Install drivers on a cloud server with GPUs

Install drivers on the cloud server with the GPU

For your information

These are instructions with an example of installing drivers on a cloud server that is created from a pre-built Ubuntu 24.04 LTS 64-bit image.

You must install drivers for NVIDIA® GPUs on a cloud server with the GPU for stable operation.

If you have created a cloud server from a pre-built GPU-optimized image, the drivers are already installed, no additional installation is required. GPU-optimized pre-built images:

Ubuntu 24.04 LTS 64-bit GPU driver;
Ubuntu 24.04 LTS 64-bit CUDA 11.8 Docker;
Ubuntu 24.04 LTS 64-bit CUDA 12.8 Docker;
Ubuntu 22.04 LTS 64-bit GPU driver;
Ubuntu 22.04 LTS 64-bit CUDA 11.8 Docker;
Ubuntu 22.04 LTS 64-bit CUDA 12.8 Docker;
Data Science VM (Ubuntu 22.04 LTS 64-bit);
Data Analytics VM (Ubuntu 22.04 LTS 64-bit).

Install drivers⁠

Connect to the cloud server with the GPU.
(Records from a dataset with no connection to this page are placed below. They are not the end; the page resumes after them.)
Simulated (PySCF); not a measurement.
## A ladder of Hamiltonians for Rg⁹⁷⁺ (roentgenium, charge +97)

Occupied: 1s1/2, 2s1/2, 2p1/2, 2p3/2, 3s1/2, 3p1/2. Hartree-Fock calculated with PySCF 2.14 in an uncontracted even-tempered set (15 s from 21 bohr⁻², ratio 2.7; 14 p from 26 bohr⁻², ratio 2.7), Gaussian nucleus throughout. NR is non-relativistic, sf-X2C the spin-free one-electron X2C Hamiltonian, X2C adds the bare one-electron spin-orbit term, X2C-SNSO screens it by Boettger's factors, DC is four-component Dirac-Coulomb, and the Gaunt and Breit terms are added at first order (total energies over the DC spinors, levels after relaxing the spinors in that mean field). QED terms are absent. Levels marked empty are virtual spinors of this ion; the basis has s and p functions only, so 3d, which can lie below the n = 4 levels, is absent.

Install the ubuntu-drivers-common package:

sudo apt install -y ubuntu-drivers-common alsa-utils

Check out the recommended driver version:

sudo ubuntu-drivers devices

A list of versions will appear in the response. The recommended version will be marked as recommended. Copy the recommended version.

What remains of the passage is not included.